In the Name of the Father, and of the Son, and of the Holy Spirit. Amen.
Last week, the Samaritan of the parable was Our Lord, and this week in the Gospel, Our Lord is not telling a parable, but rather we have an event from history; this moment in which these 10 lepers, who were following the law of the land. The law of land was that a leper was considered unclean and therefore, incapable of worship and society. And so, in the Middle East, what they would do is outside of the town precincts, away from the road, houses would be built for lepers. And then, the lepers would all live together in a sort of anti-community, so to say, because they were a community unto themselves but denied all community. And it was always away from the road so that they could come out of the dwelling in order to beg. And so, they would beg from a distance and people would leave their donation, whatever it was, and leave it there on the side of the road so that the proper distance was maintained. And so, this is the scene.
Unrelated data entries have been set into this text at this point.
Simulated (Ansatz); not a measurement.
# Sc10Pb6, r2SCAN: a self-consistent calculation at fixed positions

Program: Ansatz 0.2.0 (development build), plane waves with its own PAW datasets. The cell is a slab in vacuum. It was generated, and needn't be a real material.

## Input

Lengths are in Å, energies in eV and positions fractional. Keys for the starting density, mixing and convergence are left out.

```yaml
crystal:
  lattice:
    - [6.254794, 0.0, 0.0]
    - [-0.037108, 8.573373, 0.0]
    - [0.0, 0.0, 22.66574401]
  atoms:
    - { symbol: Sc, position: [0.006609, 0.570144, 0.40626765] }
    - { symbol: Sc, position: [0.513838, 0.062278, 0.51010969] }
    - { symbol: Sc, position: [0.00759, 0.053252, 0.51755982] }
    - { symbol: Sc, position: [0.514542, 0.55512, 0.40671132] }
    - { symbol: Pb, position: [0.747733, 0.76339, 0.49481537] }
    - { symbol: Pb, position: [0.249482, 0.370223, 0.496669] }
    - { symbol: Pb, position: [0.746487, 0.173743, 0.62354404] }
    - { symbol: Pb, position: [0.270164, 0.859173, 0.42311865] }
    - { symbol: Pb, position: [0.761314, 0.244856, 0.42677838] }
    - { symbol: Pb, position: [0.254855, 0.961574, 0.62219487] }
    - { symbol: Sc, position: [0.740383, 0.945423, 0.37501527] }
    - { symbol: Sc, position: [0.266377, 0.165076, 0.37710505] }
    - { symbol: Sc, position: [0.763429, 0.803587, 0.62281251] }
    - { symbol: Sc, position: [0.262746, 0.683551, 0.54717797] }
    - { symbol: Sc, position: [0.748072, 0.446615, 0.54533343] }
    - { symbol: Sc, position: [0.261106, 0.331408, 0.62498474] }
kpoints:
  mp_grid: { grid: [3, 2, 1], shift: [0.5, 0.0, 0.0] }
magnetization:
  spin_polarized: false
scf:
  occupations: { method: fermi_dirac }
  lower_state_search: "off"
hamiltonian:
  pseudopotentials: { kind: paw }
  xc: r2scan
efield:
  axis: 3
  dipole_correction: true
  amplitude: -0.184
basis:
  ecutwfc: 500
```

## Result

And, you know, we see in the Old Testament this multiplicity of laws, and the laws that make somebody unclean were considered a sort of… almost like a canon law. It was not a moral problem for the Jews. It was rather a question of worship because when one has been touched by blood, or one has been touched by leprosy, one has touched a cadaver, or a woman has given birth, there is a time of uncleanness when one may not enter into worship. And so, this was not a moral problem, it was a legal matter. And the reasoning was that that which regards death, right, the spilling of lifeblood, for example, leprosy, or a cadaver itself, right, can’t come into contact with the living God because there is a certain contrariety there. He is the God of the living. And so, that was the thinking.
Certainly, with regard to the lepers, that was also something where they would have to… when somebody would see a spot of leprosy to show himself to the priest who would then determine is that leprosy or not. If it’s leprosy, he has to go live in the house. If it’s something else, then continue on your way. So that also explains why Our Lord says, Go show yourselves to the priests so that they could enter again into society and to that transitory worship of the Old Testament, which was now coming to a close.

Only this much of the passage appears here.